This is an adapted excerpt from the Dec. 7 episode of “Ayman.”
On Thursday, Amnesty International, the world’s largest and most storied humanitarian organization, released a 297-page study titled “‘You Feel Like You Are Subhuman’: Israel’s Genocide Against Palestinians in Gaza.” The key word there is “genocide.”
In the 14 months since Israeli officials, like former Defense Minister Yoav Gallant, declared that no food, water, electricity or fuel would be allowed in the Gaza Strip — a remark made two days after Hamas’ Oct. 7 attack on Israel — that charge of genocide has been made against and fiercely denied by Israel and its supporters, including the United States.

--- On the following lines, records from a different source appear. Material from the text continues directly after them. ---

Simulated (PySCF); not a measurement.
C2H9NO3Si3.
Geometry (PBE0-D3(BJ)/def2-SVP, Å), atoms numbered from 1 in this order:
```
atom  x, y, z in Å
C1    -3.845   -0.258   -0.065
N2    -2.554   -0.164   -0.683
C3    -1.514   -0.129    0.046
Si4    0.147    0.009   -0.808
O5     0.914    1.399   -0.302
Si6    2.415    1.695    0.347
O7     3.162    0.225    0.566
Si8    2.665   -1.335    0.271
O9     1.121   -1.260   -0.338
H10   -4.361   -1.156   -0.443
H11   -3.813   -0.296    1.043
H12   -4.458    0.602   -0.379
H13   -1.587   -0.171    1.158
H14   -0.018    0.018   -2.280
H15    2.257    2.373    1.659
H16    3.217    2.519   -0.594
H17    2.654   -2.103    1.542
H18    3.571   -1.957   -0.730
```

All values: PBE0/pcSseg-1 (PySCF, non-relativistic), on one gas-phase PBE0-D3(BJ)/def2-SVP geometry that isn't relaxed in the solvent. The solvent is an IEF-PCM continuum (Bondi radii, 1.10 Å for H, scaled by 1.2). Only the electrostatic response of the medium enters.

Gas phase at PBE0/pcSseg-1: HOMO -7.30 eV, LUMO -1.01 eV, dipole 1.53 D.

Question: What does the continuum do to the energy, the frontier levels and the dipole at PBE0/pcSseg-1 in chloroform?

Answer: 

Back in January, the International Court of Justice ruled that it was plausible that Israel was committing genocide in Gaza. Last month, the International Criminal Court issued arrest warrants for Israeli Prime Minister Benjamin Netanyahu and Gallant for war crimes, marking the first time the ICC has done so against a Western ally of the United States.
While Amnesty International was the first international NGO to declare what Israel is doing as a genocide, other groups have meticulously documented the country’s alleged war crimes.
One of the legal scholars who advocated for these charges against Israeli leaders was Theodor Meron, a man who oversaw the world’s first genocide trials. Meron was once an Israeli diplomat, then an American judge, and was himself a survivor of the Nazi genocide of Jews.
Likewise, Aryeh Neier, founder of Human Rights Watch and one of the leading human rights experts in the world — also a Jewish refugee who fled Nazi Germany — told me back in June that, in his view, what Israel was doing in Gaza is a genocide.
They’re part of a growing list of genocide scholars and international law experts now using that word to describe Israel’s actions. And while Amnesty International was the first nongovernmental organization to call it genocide, other groups such as Human Rights Watch and the Israeli group B’tselem have meticulously documented the country’s alleged war crimes, including using starvation as a weapon of war, committing torture and sodomy in Israeli prisons, deliberate attacks on civilians, among other charges.
One thing these reports and these court rulings have in common is that they use the words of Israeli leaders, such as Gallant’s declaration about food and water being kept out of Gaza, as evidence of Israel’s intentions. But that’s not all. Both Amnesty International and the International Court of Justice have cited similar sources to allege that Israel is committing war crimes: Israeli soldiers bragging about it on social media.
As the report states:
This is evidenced by Amnesty International’s analysis of 62 videos, audio recordings and photographs posted online showing Israeli soldiers in which they made calls for the destruction of Gaza or the denial of essential services to people in Gaza, or celebrated the destruction of Palestinian homes, mosques, schools and universities, including through controlled demolitions, in some cases without apparent military necessity.
It continued:
Of these, 31 called orally or in writing for the annihilation, destruction, burning or “erasure” of Gaza, or used other similar rhetoric. The existence of a large number of these public videos and statements highlights not only systemic impunity but also the creation of an environment that emboldens, if not tacitly rewards, such behaviour.
After Amnesty International’s report was released, Israel’s Foreign Ministry stated on X: “The deplorable and fanatical organization Amnesty International has once again produced a fabricated report that is entirely false and based on lies.”
But this report adds to a growing consensus among some experts about what has happened in Gaza over the last 14 months. When people say that this is “the first livestreamed genocide in history,” it’s not just Palestinians filming their own destruction for the world to witness, it’s Israeli soldiers doing so as well.